As he approached his doorstep, an assassin’s bullet took his life – and his voice.

Our state of Mississippi has had a long and bloody battle to protect the political rights of Black people. Evers was far from the only victim in that movement.

Yet, this April, the United States Supreme Court spit in the face of Evers and the millions who risked it all and gave their lives for the right to vote.

By eviscerating Section 2 of the Voting Rights Act, the Supreme Court issued a ruling that Southern states have used to launch late-decade racially gerrymandering across the South, to dismantle congressional districts and silence the voices of Black voters. 

Medgar Evers, Mississippi field secretary for the NAACP, was assassinated outside his Jackson home in 1963. Credit: Courtesy of the FBI

With a single ruling, the court sparked a new Civil War. And this one is not being fought with weapons. It is being fought with maps.

Prior to the Voting Rights Act, we did not have a single Black member of the United States House of Representatives from the South, despite a majority of the Black population residing in the region.

After the law’s passage in 1965 and through enforcement in the courts, every state in the South elected Black lawmakers. The law ensured that communities of interest were consolidated, not chopped up and fractured out of political existence. The Voting Rights Act put more people at the table, allowed more people to participate in the process and provided safeguards that allowed people to advocate for the candidates of their choice.

Let’s be very clear: racial gerrymandering is voter suppression. It is discrimination. When Black communities are surgically split up into numerous districts, so that they only make up a small percentage of the vote share in each district, their voice and vote lose their weight.

Attacking Black political power as a front to seize illegitimate control over all of us is unacceptable and undemocratic. But Gov. Tate Reeves and his clan view it differently. To them, voter suppression is a game.

Immediately after the Supreme Court announced its ruling, Mississippi Republicans jumped on the opportunity to reverse Mississippi back to its confederate roots. They exploited the opportunity to push a map that would erase the only majority-Black congressional district in our state, which I have the honor to serve and represent.

Mississippi is almost 40% Black. But under Reeves’ congressional map, Black Mississippians lose their one and only seat in Congress.

To those of us who believe in democracy, it’s evident that Gov. Reeves is leading an effort to shut us out of the political process. But to him, this gerrymander would end what he calls my “reign of terror.”

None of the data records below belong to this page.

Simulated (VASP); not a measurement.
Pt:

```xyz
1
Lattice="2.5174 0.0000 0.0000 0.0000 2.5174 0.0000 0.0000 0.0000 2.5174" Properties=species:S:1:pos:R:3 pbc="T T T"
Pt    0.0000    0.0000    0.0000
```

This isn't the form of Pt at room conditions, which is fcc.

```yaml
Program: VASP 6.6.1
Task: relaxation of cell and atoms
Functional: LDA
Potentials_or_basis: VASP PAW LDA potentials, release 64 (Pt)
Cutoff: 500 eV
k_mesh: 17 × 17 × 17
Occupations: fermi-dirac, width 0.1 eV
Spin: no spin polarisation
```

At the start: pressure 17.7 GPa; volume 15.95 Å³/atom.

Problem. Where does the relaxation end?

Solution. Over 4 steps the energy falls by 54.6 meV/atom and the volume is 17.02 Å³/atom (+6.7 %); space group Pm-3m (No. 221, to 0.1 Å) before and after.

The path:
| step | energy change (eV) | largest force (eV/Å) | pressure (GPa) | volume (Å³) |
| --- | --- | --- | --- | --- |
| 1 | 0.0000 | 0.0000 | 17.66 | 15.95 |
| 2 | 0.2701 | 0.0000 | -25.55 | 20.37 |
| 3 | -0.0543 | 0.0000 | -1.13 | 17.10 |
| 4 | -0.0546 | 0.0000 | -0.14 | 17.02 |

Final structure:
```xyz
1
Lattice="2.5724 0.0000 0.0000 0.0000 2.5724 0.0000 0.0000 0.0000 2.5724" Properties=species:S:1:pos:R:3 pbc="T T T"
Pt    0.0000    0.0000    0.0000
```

I have proudly represented the 2nd Congressional District, and have among the best attendance records in the whole of Congress. I, along with the Congressional Black Caucus, have consistently voted for greater access to healthcare, resources to uplift the poor, for increased support for our schools, stronger infrastructure and for an end to Donald Trump’s authoritarian regime.

Attendees cheer in unison a voting rights rally at the Jackson Convention Center, Wednesday, May 20, 2026, in Jackson. Credit: Vickie D. King/Mississippi Today

Meanwhile, under Reeves’ reign, Mississippi ranks 48th out of 50 on health. And we are second-lowest in the nation on education.

If you ask me, that’s the real reign of terror plaguing Mississippians, and Reeves knows it. He and others have become so unpopular that they are rigging the system to keep their wealthy, out-of-touch and racist cronies in control of our government.

Take Shad White for example, the state auditor and a candidate for governor. He’s called for eliminating me through racial gerrymandering, and the next day, posted a photo of his AR-15 assault rifle with the caption “lock and load.” This is how they plan to maintain power, but we cannot allow it.

These are dark times for Mississippi, the South, and the whole United States. But we need to resist these attacks with every fiber in our body. We need to take this on in full force, peacefully, united and determined.

The Civil Rights Movement of the 1960s won – don’t forget that. Despite it being rigged against them, the People overwhelmed the political system. They marched and protested, they got laws passed, they eradicated Jim Crow and they secured representation in Congress that all Americans deserve.

My former colleague Congressman John Lewis reminded us that “democracy is not a state, it is an act.” Freedom must be defended day in and day out.

We know how to confront this. We’ve done it before, and we will hold all of those accountable who are hellbent to shut us down. 

As Medgar Evers’ T-shirts so pointedly proclaimed: Jim Crow Must Go.

Bennie Thompson has represented Mississippi’s 2nd District in the U.S. House since 1993. Thompson is former chair and currently the ranking member of the House Homeland Security Committee. He previously served as mayor of Bolton and on the Hinds County Board of Supervisors.